Transformations and statistics in ggplot2

  • ggplot2 also makes it easy to overlay statistical models over the data – to demonstrate we'll go back to our first example:
ggplot(data = gapminder, mapping = aes(x = gdpPercap, y = lifeExp)) +
  geom_point()

plot of chunk unnamed-chunk-10

  • Currently it's hard to see the relationship between the points due to some strong outliers in GDP per capita.

Transformations and statistics in ggplot2

  • We can change the scale of units on the x axis using the scale functions.

  • These control the mapping between the data values and visual values of an aesthetic.

  • We can also modify the transparency of the points, using the alpha function, which is especially helpful when you have a large amount of data which is very clustered.

ggplot(data = gapminder, mapping = aes(x = gdpPercap, y = lifeExp)) +
  geom_point(alpha = 0.5) + scale_x_log10()

plot of chunk unnamed-chunk-11

Transformations and statistics in ggplot2

ggplot(data = gapminder, mapping = aes(x = gdpPercap, y = lifeExp)) +
  geom_point(alpha = 0.5) + scale_x_log10()

plot of chunk unnamed-chunk-12

  • The log10 function applied a transformation to the values of the gdpPercap column before rendering them on the plot, so that each multiple of 10 now only corresponds to an increase in 1 on the transformed scale,

    • e.g. a GDP per capita of 1,000 is now 3 on the x axis, a value of 10,000 corresponds to 4 on the x axis and so on.
  • This makes it easier to visualize the spread of data on the x-axis.

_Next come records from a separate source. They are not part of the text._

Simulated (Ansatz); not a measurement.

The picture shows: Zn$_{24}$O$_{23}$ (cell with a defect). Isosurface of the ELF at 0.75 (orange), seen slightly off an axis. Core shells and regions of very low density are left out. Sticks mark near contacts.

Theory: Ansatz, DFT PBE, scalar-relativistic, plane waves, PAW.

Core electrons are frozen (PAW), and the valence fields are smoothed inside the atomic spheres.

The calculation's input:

Fitting a simple regression

  • We can fit a simple relationship to the data by adding another layer, geom_smooth:
ggplot(data = gapminder, mapping = aes(x = gdpPercap, y = lifeExp)) +
  geom_point() + scale_x_log10() + geom_smooth(method="lm")

plot of chunk unnamed-chunk-13

  • The lm method refers to the fact we are using the standard “linear model” regression function built-in to R.

  • The regression line is meant to describe the trend between an increase in income (in a log-10 scale) and the associated increase in life expectancy.

Fitting a simple regression

  • As a quick preview for the midterm, the lm function can be used directly as follows:
my_linear_model_object <- lm(lifeExp ~ log10(gdpPercap), data=gapminder)
  • Notice in the above expression, we utilize a special ~ operator to instruct the function that we are inserting a proxy for a mathematical equation.

  • This is meant to represent the formula

\[ \begin{align} Y_\mathrm{\text{Life expectancy}} = \beta_0 + \beta_1 \log_{10}\left( X_\mathrm{\text{GDP per capita}}\right) + \epsilon \end{align} \]

  • The linear model is an object that has certain built-in methods that are standard in regression analysis.

    • Specifically, it automatically performs or knows how to perform much of the mathematical analysis we should run on the above equation.

Fitting a simple regression

  • To learn a bit about the model and the statistical relationship we are studying, we can use the summary command:
summary(my_linear_model_object)

Call:
lm(formula = lifeExp ~ log10(gdpPercap), data = gapminder)

Residuals:
    Min      1Q  Median      3Q     Max 
-32.778  -4.204   1.212   4.658  19.285 

Coefficients:
                 Estimate Std. Error t value Pr(>|t|)    
(Intercept)       -9.1009     1.2277  -7.413 1.93e-13 ***
log10(gdpPercap)  19.3534     0.3425  56.500  < 2e-16 ***
---
Signif. codes:  0 '***' 0.001 '**' 0.01 '*' 0.05 '.' 0.1 ' ' 1

Residual standard error: 7.62 on 1702 degrees of freedom
Multiple R-squared:  0.6522,    Adjusted R-squared:  0.652 
F-statistic:  3192 on 1 and 1702 DF,  p-value: < 2.2e-16
  • Notice our formula is represented with a keyword argument in the above summary.

    • Various pieces of analysis used for the midterm can be derived from the above information.
    • For example, we can see the p-value for the predictor log10(gdpPercap) and the \( R^2 \) value above.

Setting additional plotting parameters

  • Back in the plot, we can make the line thicker by setting the size aesthetic in the geom_smooth layer:
ggplot(data = gapminder, mapping = aes(x = gdpPercap, y = lifeExp)) +
  geom_point() + scale_x_log10() + geom_smooth(method="lm", size=1.5)

plot of chunk unnamed-chunk-16

  • There are two ways an aesthetic can be specified. Here we set the size aesthetic by passing it as an argument to geom_smooth.

  • Previously in the lesson we've used the aes function to define a mapping between data variables and their visual representation.

Multi-panel figures

  • Earlier we visualized the change in life expectancy over time across all countries in one plot but we can split this out over multiple panels by adding a layer of facet panels.

  • We start by making a subset of data including only countries located in the Americas.

  • This includes 25 countries, which will begin to clutter the figure.

americas <- gapminder[gapminder$continent == "Americas",]
ggplot(data = americas, mapping = aes(x = year, y = lifeExp)) +
  geom_line() + facet_wrap( ~ country) 

plot of chunk unnamed-chunk-17

  • The facet_wrap layer also takes a “formula” as its argument, denoted by the tilde (~), telling R to draw a panel for each unique value in the country column of the gapminder dataset.